Nanoscale Relative Emission Efficiency Mapping Using Cathodoluminescence g(2) Imaging.

Cathodoluminescence (CL) imaging spectroscopy provides two-dimensional optical excitation images of photonic nanostructures with a deep-subwavelength spatial resolution. So far, CL imaging was unable to provide a direct measurement of the excitation and emission probabilities of photonic nanostructures in a spatially resolved manner. Here, we demonstrate that by mapping the cathodoluminescence autocorrelation function g(2) together with the CL spectral distribution the excitation and emission rates can be disentangled at every excitation position. We use InGaN/GaN quantum wells in GaN nanowires with diameters in the range 200-500 nm as a model system to test our new g(2) mapping methodology and find characteristic differences in excitation and emission rates both between wires and within wires. Strong differences in the average CL intensity between the wires are the result of differences in the emission efficiencies. At the highest spatial resolution, intensity variations observed within wires are the result of excitation rates that vary with the nanoscale geometry of the structures. The fact that strong spatial variations observed in the CL intensity are not only uniquely linked to variations in emission efficiency but also linked to excitation efficiency has profound implications for the interpretation of the CL data for nanostructured geometries in general.

Cathodoluminescence (CL) spectroscopy is a well-known technique for the optical characterization of nanomaterials.[1−10] In CL, a high-energy electron beam in an electron microscope is raster-scanned over the surface of a material, and both the secondary electron (SE) emission and the emitted light are simultaneously collected.[11−13] In this way, the obtained CL emission pattern can be correlated with the geometry of the sample. Due to the small electron-beam interaction volumes that are attainable, CL spectroscopy can provide optical excitation maps with a deep-subwavelength spatial resolution.

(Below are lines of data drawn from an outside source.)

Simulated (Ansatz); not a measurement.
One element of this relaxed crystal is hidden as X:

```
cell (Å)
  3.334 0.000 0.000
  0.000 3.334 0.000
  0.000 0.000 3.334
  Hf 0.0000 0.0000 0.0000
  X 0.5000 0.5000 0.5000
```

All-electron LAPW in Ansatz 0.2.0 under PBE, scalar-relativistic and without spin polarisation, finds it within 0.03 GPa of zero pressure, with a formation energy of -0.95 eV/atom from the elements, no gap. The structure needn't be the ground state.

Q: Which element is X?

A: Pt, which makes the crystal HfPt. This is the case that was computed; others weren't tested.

The intensity of the detected CL emission at every electron-beam position is determined both by the local excitation efficiency of the radiating material by the incoming electron and the emission efficiency of the material itself.[11,12] While conventional CL spectroscopy yields optical spectra in a quantitative way, it does not enable separation of the excitation and emission rates. In SEM, the excitation efficiency depends strongly on the 3D geometry, e.g., edges, corners, facets, stratification, and depth variations.[14] This implies that interesting features in the emission efficiency, connected to the intrinsic properties of the material, often remain hidden in conventional CL mapping. Until now, the excitation efficiency has to be retrieved independently using 3D beam-tracing Monte Carlo simulations that have to take into account the full sample geometry and all carrier diffusion processes.[15−17] However, this approach is time-consuming and relies on a large number of assumptions, in particular in the carrier dynamics. Furthermore, retrieving the full 3D geometry requires advanced (destructive) cross-sectional imaging using focused ion beam milling, for example. Therefore, in order to obtain a fundamental understanding of the intrinsic properties of optical nanostructures, it is essential to obtain information on the excitation and emission rates in a direct manner. Such data are invaluable to obtain insight into material quality and (in)homogeneity of optical nanostructures, essential parameters in device characterization and optimization.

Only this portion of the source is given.